In this example, we have one topic with four partitions, one consumer group and three consumers inside the consumer group. Consumer 0 and consumer 2 read from one partition each, whereas consumer 1 reads from two partitions.

The group.id is equal to Consumer group. Your group.id always represents a unique name/ID of your consumer group across your Kafka cluster. A consumer group can have one or multiple consumers, but only as many consumers as partitions are available in the topic.

Here we have four partitions and three consumers joined the consumer group: Consumer 0, Consumer 1 and Consumer 2. Each ID (or name) of a consumer represents the consumer.id. We can have a maximum of four consumers (i.e. consumer.ids) because the topic has four partitions.

Each consumer has a unique consumer.id across its consumer group. If you don't define a consumer.id, the Kafka client (Java, Python, Node.js, etc) usually chooses a random ID.

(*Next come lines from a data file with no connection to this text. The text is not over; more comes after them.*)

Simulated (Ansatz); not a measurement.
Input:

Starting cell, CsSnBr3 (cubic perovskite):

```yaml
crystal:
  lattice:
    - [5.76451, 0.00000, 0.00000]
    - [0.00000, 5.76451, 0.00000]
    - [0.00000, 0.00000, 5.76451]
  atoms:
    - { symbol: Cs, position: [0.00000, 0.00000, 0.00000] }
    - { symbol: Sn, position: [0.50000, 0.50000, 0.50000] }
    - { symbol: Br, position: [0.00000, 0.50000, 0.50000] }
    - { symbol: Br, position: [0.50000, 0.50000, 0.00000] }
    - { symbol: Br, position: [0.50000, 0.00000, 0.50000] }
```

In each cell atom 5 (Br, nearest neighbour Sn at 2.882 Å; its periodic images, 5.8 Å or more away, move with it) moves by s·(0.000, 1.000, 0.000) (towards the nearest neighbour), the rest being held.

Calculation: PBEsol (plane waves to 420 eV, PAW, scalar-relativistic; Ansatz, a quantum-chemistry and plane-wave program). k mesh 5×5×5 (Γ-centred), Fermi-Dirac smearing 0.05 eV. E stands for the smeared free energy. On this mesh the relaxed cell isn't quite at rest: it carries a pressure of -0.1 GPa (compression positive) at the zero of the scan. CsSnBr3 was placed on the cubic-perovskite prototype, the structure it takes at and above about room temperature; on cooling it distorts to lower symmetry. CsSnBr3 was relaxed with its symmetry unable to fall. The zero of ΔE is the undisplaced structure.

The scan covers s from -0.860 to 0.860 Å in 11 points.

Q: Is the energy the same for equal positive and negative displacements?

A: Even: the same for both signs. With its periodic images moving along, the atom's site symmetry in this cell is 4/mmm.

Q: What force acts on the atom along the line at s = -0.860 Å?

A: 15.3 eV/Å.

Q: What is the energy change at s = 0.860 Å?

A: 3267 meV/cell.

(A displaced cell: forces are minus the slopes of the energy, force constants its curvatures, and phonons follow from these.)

Another good example to understand the relationship between group.id and consumer.id is the following figure:

enter image description here

Topic T1 has four partitions, and two consumer groups exist, group 1 and group 2. Group 1 holds four consumers (maxed out), while group 2 holds two consumers (space for 2 more consumers). Both consumers in group 2 read from two partitions each. In group 1, each consumer just reads from one partition.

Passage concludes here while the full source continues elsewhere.